Saturday, December 1, 2007

Grown-up Mac & Cheese

I had a chunk of ever-so-stinky old raclette in my fridge, some leftover heavy cream from my pumpkin pie expedition, and some mushrooms that were really needing use. And, I had some leftover roasted acorn squash. And, I'd been craving something creamy and starchy, since the snow is currently dumping all over the Midwest. And, since necessity is the mother of invention . . . I created my new invention, something I'll try freezing and thus may be eating for several weeks: Grown-up Macaroni and Cheese. All I can say is, Yum. It may sound kind of odd, but man it's rich and delicious, without being very cheesey.

Grown-up Macaroni and Cheese

  • 1 pound elbow macaroni, cooked (with ample salt in the water) and drained
  • 1 chunk raclette, trimmed of rind and chopped into small pieces
  • Small amount of creamy blue cheese (I used a little hunk of leftover cambozola), cut into small pieces
  • some heavy cream (about 3 Tablespoons)
  • some butter (about 3 Tablespoons)
  • 3 zucchini squash, thinly sliced in half-circle shapes
  • 1 acorn squash, roasted
  • 1 bunch of broccoli, steamed, drained, then chopped into small pieces
  • 3/4 pound mushrooms, thinly sliced
  • meat from 1 Amish rotisserie chicken, chopped into small pieces (omit for vegetarians)
  • salt
  • pepper
  • a little olive oil

  1. When the pasta is finished, empty out the pot and put it back on the burner over low heat.
  2. Put the butter in the bottom of the pot, pour in the cream, and add the cheese, stirring frequently to prevent any scorching or other troubles.
  3. In a large skillet, saute the mushrooms and zucchini in olive oil. Season with a little fresh-ground pepper. Saute until they are nicely browning and the zucchini is getting soft.
  4. When the cheeses are melting nicely into the cream and butter, scrape the acorn squash out of its shell and mix into the pot. Add the cooked pasta, mixing well.
  5. Add the sauteed mushrooms and zucchini and the steamed broccoli.
  6. Add the chicken pieces, if you're using them, and mix it all up.
  7. (I'm contemplating an added step of putting it in a baking pan covered with parmesan and other Italian cheeses and baking it for a while. But honestly, it's so good just like this, I'm not going to bother right now!)
This makes such a big batch, it would be a good potluck dish. I'm going to try freezing individual portions for lunches and I'll let you know how that goes.

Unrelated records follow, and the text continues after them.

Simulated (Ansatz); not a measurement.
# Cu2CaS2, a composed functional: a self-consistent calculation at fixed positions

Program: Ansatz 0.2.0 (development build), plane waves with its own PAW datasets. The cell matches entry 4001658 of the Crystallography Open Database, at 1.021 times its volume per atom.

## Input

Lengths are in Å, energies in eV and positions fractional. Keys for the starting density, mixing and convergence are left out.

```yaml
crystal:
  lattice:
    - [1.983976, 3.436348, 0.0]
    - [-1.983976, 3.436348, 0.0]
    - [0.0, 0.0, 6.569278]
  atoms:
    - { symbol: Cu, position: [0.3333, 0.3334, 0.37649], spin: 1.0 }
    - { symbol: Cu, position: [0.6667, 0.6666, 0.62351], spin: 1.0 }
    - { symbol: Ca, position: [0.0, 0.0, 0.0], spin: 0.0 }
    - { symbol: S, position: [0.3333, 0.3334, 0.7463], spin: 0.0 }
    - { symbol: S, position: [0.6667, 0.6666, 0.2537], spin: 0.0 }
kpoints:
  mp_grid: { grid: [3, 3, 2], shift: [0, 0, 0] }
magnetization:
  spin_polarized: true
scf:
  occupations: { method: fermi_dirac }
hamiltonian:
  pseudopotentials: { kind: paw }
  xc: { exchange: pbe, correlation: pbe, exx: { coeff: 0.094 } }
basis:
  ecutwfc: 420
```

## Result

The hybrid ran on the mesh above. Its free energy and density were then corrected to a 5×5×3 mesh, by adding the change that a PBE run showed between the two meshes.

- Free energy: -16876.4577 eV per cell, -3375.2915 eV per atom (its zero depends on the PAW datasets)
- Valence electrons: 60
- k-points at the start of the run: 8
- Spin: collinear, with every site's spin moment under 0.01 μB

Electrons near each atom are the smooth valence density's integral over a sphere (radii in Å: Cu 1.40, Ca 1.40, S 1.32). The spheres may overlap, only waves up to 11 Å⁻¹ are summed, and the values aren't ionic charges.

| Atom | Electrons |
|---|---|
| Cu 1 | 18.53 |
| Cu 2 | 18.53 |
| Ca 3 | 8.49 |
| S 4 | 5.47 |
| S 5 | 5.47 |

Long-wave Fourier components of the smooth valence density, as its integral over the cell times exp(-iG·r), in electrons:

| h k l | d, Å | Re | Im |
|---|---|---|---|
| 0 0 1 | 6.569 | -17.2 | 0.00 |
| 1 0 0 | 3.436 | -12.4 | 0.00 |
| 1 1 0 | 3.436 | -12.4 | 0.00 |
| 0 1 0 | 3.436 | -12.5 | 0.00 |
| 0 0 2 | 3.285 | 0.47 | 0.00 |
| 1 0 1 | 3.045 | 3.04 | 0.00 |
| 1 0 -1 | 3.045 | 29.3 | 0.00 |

Saturday, November 24, 2007

Dinner tonight: Garlic Lovers' Special

Tonight I'm preparing a simple dinner. Leftover pasta from last night and chili-garlic roasted broccoli. I must still be fighting that cold, because I sure am craving garlic. I wouldn't necessarily recommend these dishes together for most folks.

The pasta is one of my all-time favorites, an old standby I made up when I was living in Austin around the corner from the Wheatsville food co-op. Super simple, but delicious:

Whole wheat spaghetti with kale, garlic, white beans, walnuts, and herbs

  • whole wheat spaghetti
  • garlic
  • olive oil
  • salt
  • pepper
  • lavender
  • herbes de provence
  • 1 bunch kale
  • 1 can white beans
  • handful of walnuts (more if omitting beans)
  • fresh parmesan cheese
  • (cheese is optional; you can also opt for either beans or nuts)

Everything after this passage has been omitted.